Six youth-led startups have emerged as winners and runners-up of the 8th Youth Co:Lab National Innovation Challenge 2026, co-led by UNDP India and the Citi Foundation in partnership with the Atal Innovation Mission and NITI Aayog, selected from over 350 applications across 28 Indian states across themes including circular economy, sustainable food systems and eco-friendly textiles. The top three winners each received seed grants of 350,000 rupees alongside comprehensive ecosystem access, while three runners-up received 220,000 rupees each, with the winning ventures spanning biodegradable drinking straws from aquatic grasses, agricultural residue-based packaging foam and circular recovery of raw materials from decommissioned solar panels. More than 40 percent of the chosen ventures in this edition are women-led, with Prateek Deshmukh, Program Director of the Atal Innovation Mission at NITI Aayog, describing the challenge as addressing India's distribution problem of capital, mentorship and opportunity that is too concentrated in major urban centres and too narrow for women, people with disabilities and founders from socially disadvantaged backgrounds.

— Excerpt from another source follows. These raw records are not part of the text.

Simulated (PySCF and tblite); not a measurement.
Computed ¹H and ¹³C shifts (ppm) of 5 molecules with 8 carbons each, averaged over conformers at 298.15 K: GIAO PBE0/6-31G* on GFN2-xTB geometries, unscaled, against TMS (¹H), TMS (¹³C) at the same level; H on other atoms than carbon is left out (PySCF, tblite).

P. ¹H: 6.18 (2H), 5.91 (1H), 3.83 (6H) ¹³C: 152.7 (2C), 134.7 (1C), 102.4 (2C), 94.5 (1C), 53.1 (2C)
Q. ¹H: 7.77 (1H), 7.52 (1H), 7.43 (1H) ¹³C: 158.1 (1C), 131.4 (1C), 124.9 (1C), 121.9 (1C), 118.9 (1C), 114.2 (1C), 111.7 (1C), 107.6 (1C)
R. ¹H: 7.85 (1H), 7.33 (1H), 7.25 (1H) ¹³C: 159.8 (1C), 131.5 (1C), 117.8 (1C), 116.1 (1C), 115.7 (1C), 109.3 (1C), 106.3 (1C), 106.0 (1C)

The Winning Ventures and Their Circular Economy Solutions
The three winning startups address distinct material waste and single-use plastic challenges with commercially deployable solutions rather than early-stage concepts. NavaPrayoga Labs, operating as Grassip, has developed 100 percent biodegradable, non-soggy drinking straws manufactured from natural aquatic grasses to eliminate single-use plastics, targeting the food service market where regulatory pressure on plastic straws is creating structural commercial demand for credible alternatives that perform comparably to conventional products. UnBubble converts agricultural crop residues and husks into plant-based, water-soluble packaging foam designed to replace non-recyclable thermocol and traditional plastic bubble wrap, addressing the significant waste stream generated by e-commerce and logistics packaging at a moment when extended producer responsibility regulations in India are increasing the commercial cost of conventional plastic packaging.
Ecorenowa Solutions operates a clean-tech recovery system that reclaims valuable raw materials from decommissioned solar panels, introducing circularity to the renewable energy sector at precisely the moment when India's rapidly growing solar installation base is beginning to generate significant volumes of end-of-life panels requiring responsible processing. The solar panel recycling opportunity is commercially significant given India's commitment to 500 gigawatts of renewable energy capacity by 2030 and the growing recognition that managing the waste stream from retiring solar panels is essential for the long-term sustainability credentials of the renewable energy transition. The three runner-up ventures address recyclable paper-based honeycomb cushioning for shipping, clean-tech optimisation of sustainable food supply chains and textile waste transformation into commercial fashion goods, completing a portfolio that covers circular packaging, agricultural sustainability and fashion circularity across India's most material waste challenge areas.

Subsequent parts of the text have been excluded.